RSS Git Download  Clone
Raw Blame History 5kB 146 lines
"""Speaker diarization via voice fingerprinting.

Computes a 256-dim embedding per audio chunk (resemblyzer / GE2E), then assigns
a stable `Speaker N` label by cosine-similarity against running cluster centroids.
Runs on GPU (CUDA) when available, falls back to CPU.
"""

import io
import threading
import wave as wavmod

try:
    import numpy as np
    _HAS_NUMPY = True
except ImportError:
    np = None
    _HAS_NUMPY = False

_encoder = None
_encoder_device = None
_encoder_lock = threading.Lock()

# Running speaker clusters: list of dicts { "centroid": np.ndarray, "count": int }
_clusters = []
_clusters_lock = threading.Lock()

# Cosine similarity threshold for matching an existing speaker.
# Higher = stricter (more new speakers), lower = looser (more merging).
# 0.75 is a reasonable default for resemblyzer / VoxCeleb embeddings.
SIMILARITY_THRESHOLD = 0.75


def _load_encoder():
    """Lazy-load the resemblyzer VoiceEncoder on CUDA if possible, else CPU."""
    global _encoder, _encoder_device
    if _encoder is not None:
        return _encoder
    with _encoder_lock:
        if _encoder is not None:
            return _encoder
        if not _HAS_NUMPY:
            print("  Diarizer: disabled (install with: pip install p3x-meet-assistant[gpu])")
            _encoder = False
            return _encoder
        try:
            import torch
            from resemblyzer import VoiceEncoder
            device = "cuda" if torch.cuda.is_available() else "cpu"
            _encoder = VoiceEncoder(device=device)
            _encoder_device = device
            print(f"  Diarizer: VoiceEncoder loaded on {device}")
        except Exception as e:
            print(f"  Diarizer: disabled ({e})")
            _encoder = False  # sentinel: unavailable
    return _encoder


def is_available():
    enc = _load_encoder()
    return enc is not None and enc is not False


def device():
    _load_encoder()
    return _encoder_device


def _wav_bytes_to_float32(wav_bytes):
    """Decode WAV bytes to mono float32 at 16kHz expected by resemblyzer."""
    with wavmod.open(io.BytesIO(wav_bytes), "rb") as wf:
        sample_rate = wf.getframerate()
        n_channels = wf.getnchannels()
        sample_width = wf.getsampwidth()
        frames = wf.readframes(wf.getnframes())
    if sample_width != 2:
        return None, None
    audio = np.frombuffer(frames, dtype=np.int16).astype(np.float32) / 32768.0
    if n_channels > 1:
        audio = audio.reshape(-1, n_channels).mean(axis=1)
    return audio, sample_rate


def _resample_to_16k(audio, sample_rate):
    if sample_rate == 16000:
        return audio
    # Linear resample — good enough for voice embedding
    ratio = 16000 / sample_rate
    new_len = int(len(audio) * ratio)
    idx = np.linspace(0, len(audio) - 1, new_len)
    return np.interp(idx, np.arange(len(audio)), audio).astype(np.float32)


def _cosine(a, b):
    na = np.linalg.norm(a)
    nb = np.linalg.norm(b)
    if na == 0 or nb == 0:
        return 0.0
    return float(np.dot(a, b) / (na * nb))

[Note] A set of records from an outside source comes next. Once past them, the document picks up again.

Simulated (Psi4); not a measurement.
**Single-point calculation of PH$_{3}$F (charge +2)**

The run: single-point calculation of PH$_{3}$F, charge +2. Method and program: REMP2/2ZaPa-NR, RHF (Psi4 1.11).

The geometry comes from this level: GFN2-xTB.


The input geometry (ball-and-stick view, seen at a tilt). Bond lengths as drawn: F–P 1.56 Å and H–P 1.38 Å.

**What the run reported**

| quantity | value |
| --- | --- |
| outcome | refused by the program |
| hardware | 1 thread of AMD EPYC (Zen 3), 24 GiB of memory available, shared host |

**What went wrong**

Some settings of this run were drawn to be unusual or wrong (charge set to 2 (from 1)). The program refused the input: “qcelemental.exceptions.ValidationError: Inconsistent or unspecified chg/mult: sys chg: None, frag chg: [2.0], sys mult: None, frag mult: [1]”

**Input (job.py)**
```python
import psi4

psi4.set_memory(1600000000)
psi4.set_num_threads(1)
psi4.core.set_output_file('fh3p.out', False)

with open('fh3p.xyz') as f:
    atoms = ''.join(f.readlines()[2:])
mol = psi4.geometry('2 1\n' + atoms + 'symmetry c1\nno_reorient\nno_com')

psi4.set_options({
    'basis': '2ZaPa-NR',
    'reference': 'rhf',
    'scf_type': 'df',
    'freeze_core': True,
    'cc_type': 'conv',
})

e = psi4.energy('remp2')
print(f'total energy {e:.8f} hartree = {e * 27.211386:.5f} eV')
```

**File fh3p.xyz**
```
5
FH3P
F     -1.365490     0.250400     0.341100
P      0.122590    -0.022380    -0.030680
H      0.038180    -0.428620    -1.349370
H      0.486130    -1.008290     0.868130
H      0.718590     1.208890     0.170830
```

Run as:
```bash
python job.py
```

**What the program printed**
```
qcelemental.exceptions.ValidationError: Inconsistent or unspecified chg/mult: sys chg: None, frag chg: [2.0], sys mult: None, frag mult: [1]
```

def identify_speaker(wav_bytes):
    """Return a 1-based integer speaker id for the given WAV chunk, or None on failure."""
    enc = _load_encoder()
    if not enc:
        return None
    try:
        audio, sr = _wav_bytes_to_float32(wav_bytes)
        if audio is None or len(audio) < 16000 * 0.5:  # <0.5s
            return None
        audio = _resample_to_16k(audio, sr)
        embedding = enc.embed_utterance(audio)
    except Exception:
        return None

    with _clusters_lock:
        best_idx, best_sim = -1, -1.0
        all_sims = []
        for i, c in enumerate(_clusters):
            sim = _cosine(embedding, c["centroid"])
            all_sims.append(sim)
            if sim > best_sim:
                best_sim, best_idx = sim, i
        if best_idx >= 0 and best_sim >= SIMILARITY_THRESHOLD:
            c = _clusters[best_idx]
            n = c["count"]
            c["centroid"] = (c["centroid"] * n + embedding) / (n + 1)
            c["count"] = n + 1
            sims_str = ", ".join(f"{s:.2f}" for s in all_sims)
            print(f"  [diarize] match S{best_idx + 1} (sim={best_sim:.2f}; all=[{sims_str}])")
            return best_idx + 1
        _clusters.append({"centroid": embedding.astype(np.float32), "count": 1})
        sims_str = ", ".join(f"{s:.2f}" for s in all_sims) if all_sims else "none"
        print(f"  [diarize] NEW S{len(_clusters)} (best={best_sim:.2f}; all=[{sims_str}])")
        return len(_clusters)


def reset():
    """Clear all learned speakers (e.g. new session)."""
    with _clusters_lock:
        _clusters.clear()


def speaker_count():
    with _clusters_lock:
        return len(_clusters)